Home » » How Fat is Your (Prior’s) Tail?

# How Fat is Your (Prior’s) Tail?

How Fat is Your (Prior’s) Tail?
This paper is from LingPipe Blog

What kind of prior should you use for logistic regression (aka maximum entropy) coefficients? The common choices are the Laplace prior (aka L1 regularization, aka double exponential prior, aka the lasso), the Gaussian prior (aka L2 regularization, aka normal, aka ridge regression), and more recently, the Cauchy prior (aka Lorentz, aka Student-t with one degree of freedom).

These are all symmetric priors, and we typically use zero mean distributions as priors (or zero median in the Cauchy, which has no mean because the integral diverges). The effect is that there’s a penalty for larger coefficients, or looked at the other way, the priors shrink the parameters.

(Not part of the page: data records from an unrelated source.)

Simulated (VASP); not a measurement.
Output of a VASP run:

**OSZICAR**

The main difference between the priors is how fat their tails are. For a given variance, the Laplace prior has very thin tails compared to the Gaussian, and the Cauchy has very thick tails compared to the Gaussian.

There’s an interesting paper by Goodman, Exponential Priors for Maximum Entropy Models, for which Microsoft received a blatantly ridiculous patent. Maybe we’ll get a nastygram from Redmond for using a textbook technique. Like the stats textbooks, Goodman notes that the Laplace prior likes to shrink coefficients to zero, effectively performing a kind of Bayesian feature selection.

There’s also a more recent offering by Genkin, Lewis and Madigan, Large-scale Bayesian logistic regression for text categorization, which covers both L1 and L2 regularization, which also comes with an open-source implementation for the multinomial case. This paper does a good job of comparing regularized logistic regression to SVM baselines. Dave Lewis has been a great help in understanding the math and algorithms behind logistic regression, particularly the one-parameter vector vs. two-parameter vector case, and the implications for priors and offsets in sparse computations.

There’s an interesting paper by Gelman, Jakulin, Su and Pittau, A Default Prior Distribution for Logistic and Other Regression Models, in which they argue that after centering and variance adjusting inputs, the Cauchy prior is a good general purpose prior. They evaluate on a range of binary classification problems.

I just had coffee with Andrew Gelman after guest-lecturing in his stat computation class, and we had a chat about regularization and about discriminitive versus generative models. He wasn’t happy with Laplace priors being applied willy-nilly, suggesting instead that feature selection be done separately from feature estimation. Andrew also surprised me in that he thinks of logistic regression as a generative model (”of course it’s generative, it’s Bayesian”, I believe he said); but for me, this is odd, because the data’s “generated” trivially. He was keen on my trying out some kind of posterior variance fiddling to move from a maximum a posteriori form of reasoning to a more Bayesian one. The only problem is that I just can’t invert the million by million matrix needed for the posterior variance estimates.

The issue here is a culture conflict between “machine learning” and “statistics”. If you read Hill and Gelman’s book on regression, it’s study after study of small dimensionality problems with dense data, not much data, and carefully engineered features and interaction features. Natural language problems, like most machine learning problems, involve millions of features and very sparse vectors. Maybe different techniques work better for quantitatively different problems.